In this Torah portion, Joseph continues his cat-and-mouse game with his puzzled brothers, who cannot connect this austere, distant, kohl-eyed stranger with their frightened, seventeen-year-old stripling brother whom they sold into slavery so many years ago. He accuses them of spying, theft, and other capital crimes against the Imperial Kingdom of Egypt; he warns them that Benjamin, their aged father Israel’s favorite, must remain with him as an eternal hostage, for the crime of stealing his “divining cup.”
The brothers are abashed, shocked, and confused by this string of charges; they are simple country folk, and out of their depth before this wily, sharp-tongued bureaucrat. Their heads are spinning, but they desperately recall their promise to their aged father: no harm must come to his favorite, to Benjamin. Joseph finishes his harangue, folds his arms, and waits for the brothers’ reply. A deadly silence falls.
Into the breach steps Judah—it is clear that we are seeing a foreshadowing of that tribe’s leadership position in the future, and why we are, today, called “Jews” (originally “Judeans”), and not “Benjaminites” or “Josephites.” His speech is fifteen verses in length, and it is both simple and eloquent, reminding the Pharaoh’s viceroy why, if he imprisons their baby brother, Father Jacob will die of a broken heart, having lost both of his favorites, Joseph and Benjamin.

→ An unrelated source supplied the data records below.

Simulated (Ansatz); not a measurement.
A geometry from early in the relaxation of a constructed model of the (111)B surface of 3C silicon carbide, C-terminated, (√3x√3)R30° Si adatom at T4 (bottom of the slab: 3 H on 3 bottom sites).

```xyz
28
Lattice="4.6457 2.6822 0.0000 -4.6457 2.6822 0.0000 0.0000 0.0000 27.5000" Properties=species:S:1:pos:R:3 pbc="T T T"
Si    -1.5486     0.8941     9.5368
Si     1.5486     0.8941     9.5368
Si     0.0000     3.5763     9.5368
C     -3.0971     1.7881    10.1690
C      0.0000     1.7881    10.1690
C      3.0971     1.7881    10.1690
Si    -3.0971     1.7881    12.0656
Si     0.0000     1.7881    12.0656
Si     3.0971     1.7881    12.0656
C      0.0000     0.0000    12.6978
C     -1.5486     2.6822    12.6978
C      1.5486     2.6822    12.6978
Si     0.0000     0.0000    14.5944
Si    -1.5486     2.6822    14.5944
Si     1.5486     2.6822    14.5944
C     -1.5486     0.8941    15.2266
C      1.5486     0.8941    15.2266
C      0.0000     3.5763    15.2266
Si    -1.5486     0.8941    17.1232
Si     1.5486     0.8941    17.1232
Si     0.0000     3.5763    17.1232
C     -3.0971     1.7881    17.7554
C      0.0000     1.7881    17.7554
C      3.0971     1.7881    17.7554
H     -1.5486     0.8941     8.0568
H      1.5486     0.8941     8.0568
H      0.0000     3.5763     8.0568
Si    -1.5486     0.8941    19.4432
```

These words penetrate Joseph’s heart of stone, and break the psychological barrier he has erected between himself and his family; he can no longer maintain his cool, polished, cosmopolitan façade. In a choked voice, he orders his guards to clear the room of all Egyptians save himself, and, switching to Hebrew, he confesses to his shocked brothers, “I am Joseph; does my father yet live?”
Of which “father” is Joseph speaking? Hasn’t Israel, his beloved parent, been the subject of the entire discussion up to this point? I believe that this, his first, self-revealingly honest query to his brothers, his first confession on their mutual road to reconciliation, points to something deeper than the physical father to whom they all owe their beginnings. No: we are speaking here of Israel’s ideals—the life-lessons which the young Jacob learned during his experiences with Esav, with Lavan; his years of infertility-struggle with Rachel; his finally learning to love Leah, who rose above her demeaned status to become a proud mother of tribes; and not to forget Bilhah and Zilpah, whose voices also yearned to rise beyond their scorned concubine-status. All the brothers who, symbolically, become our own fathers, are eternally bequeathing to us our destiny, in this confusing, competitive, modern world of economics and politics, where we struggle daily to find our place.
Where, indeed, do we Jews belong, in a world which continues to need our fabled morality, our ideals, our refusal to follow a crowd to do evil? It will never be an easy world in which to be a Jew, not if being a Jew means to cry out, “What you are doing is wrong, and I must help you to change”—be it social conditions, poverty, ignorance, or the Abyss which threatens to cut off human beings from understanding that we are all, all of us!—made in the Image of God.